Detection requires expertise in both attack techniques and the behavior of the monitored systems. It also requires ongoing updates and enhancements. It’s therefore critical that any system used for detecting brute force attacks must include out of the box algorithms and updates to those detection algorithms. It’s not enough to simply provide the means to collect events and write the rules or algorithms, which leaves the user with the task of implementing the actual detection logic. It also suggests that it might be worthwhile to understand how a system detects brute force – rather than just relying on a general promise for detecting brute force. There’s just so much more to it than a textbook example will provide.

It is also yet another great example of why a layered detection system that will capture attackers past the infiltration point is critical: and why the cyber kill-chain is a good place to start.

Exploring Windows File Activity Monitoring with the Windows Event Log

Exploring Windows File Activity Monitoring with the Windows Event Log

One might hope that Microsoft would provide straightforward and coherent file activity events in the Windows event log. The file event log is important for all the usual reasons –  compliance, forensics, monitoring privileged users, and detecting ransomware and other malware attacks while they’re happening.  A log of file activities seems so simple and easy, right? All that’s needed is a timestamp, user name, file name, operation (create, read, modify, rename, delete, etc.), and a result (success or failure).

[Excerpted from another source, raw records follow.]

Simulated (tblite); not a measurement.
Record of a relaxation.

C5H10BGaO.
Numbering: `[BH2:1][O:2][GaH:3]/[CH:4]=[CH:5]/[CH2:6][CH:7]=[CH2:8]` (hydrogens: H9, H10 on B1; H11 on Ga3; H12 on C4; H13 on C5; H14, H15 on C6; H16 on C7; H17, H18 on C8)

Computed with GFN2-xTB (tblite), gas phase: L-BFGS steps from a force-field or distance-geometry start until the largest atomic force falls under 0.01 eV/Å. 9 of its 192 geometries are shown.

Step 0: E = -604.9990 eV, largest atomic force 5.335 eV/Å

But this is Microsoft. And they never, ever do anything that’s nice and easy.

The Case of “Delete”

Let’s start with delete, the simplest scenario. Google “Windows file delete event” and the first answer, as usual, will be from Randy Franklin Smith’s Windows Event Encyclopedia: “4660: An object was deleted”.

To a Windows event newbie, it would appear that our research effort is complete. Unfortunately, this delete event is missing one critical piece of information: the file name. Why? If you’re detecting ransomware, one would want to know which files are being encrypted. Likewise, when being alerted on privileged user access to sensitive files, one would expect to know exactly which files were accessed.

The hard part is: how do you determine the file name associated with an event? Even identifying something as simple as a file name isn’t easy because Windows event information is spread out across multiple log entries. For example, you’d have to correlate the delete event 4660 with the “access object” event 4663. In practice, you’d create a search for matching 4660 and 4663 events, and then combine information from both events to derive a more user-friendly log entry.

Let’s continue discussing the correlations needed to implement file activity monitoring using the Windows event log. The actual implementation depends on the tools used to collect the event: a database query, a program, or a dedicated correlation engine – a program tailored for such activity.

The Windows File Activity Audit Flow

Windows does not log file activity in a way that you’d expect. Instead, it logs granular file operations that require further processing. So let’s deep dive into how Windows logs file operations.

The diagram below outlines how Windows logs each file operation using multiple micro-operations logs:The delete operation is a unique case in that there is a fourth event, 4660, mentioned above. The sequence is identified by the “Handle ID” event property which is unique to this sequence (at least until a reboot).

The event that provides the most information is 4663, identifying that an attempt was made to access an object. However, the name is misleading because Windows only issues the event when the operation is complete. In reality, there might be multiple 4663 events for a single handle, logging smaller operations that make up the overall action. For example, a rename involves a read, delete, and a write operation. Also, one 4663 event might include multiple values in the “Accesses” property which lists access rights exercised to perform the operation. Those “Accesses” serve as our guideline for the operations themselves. More on that later.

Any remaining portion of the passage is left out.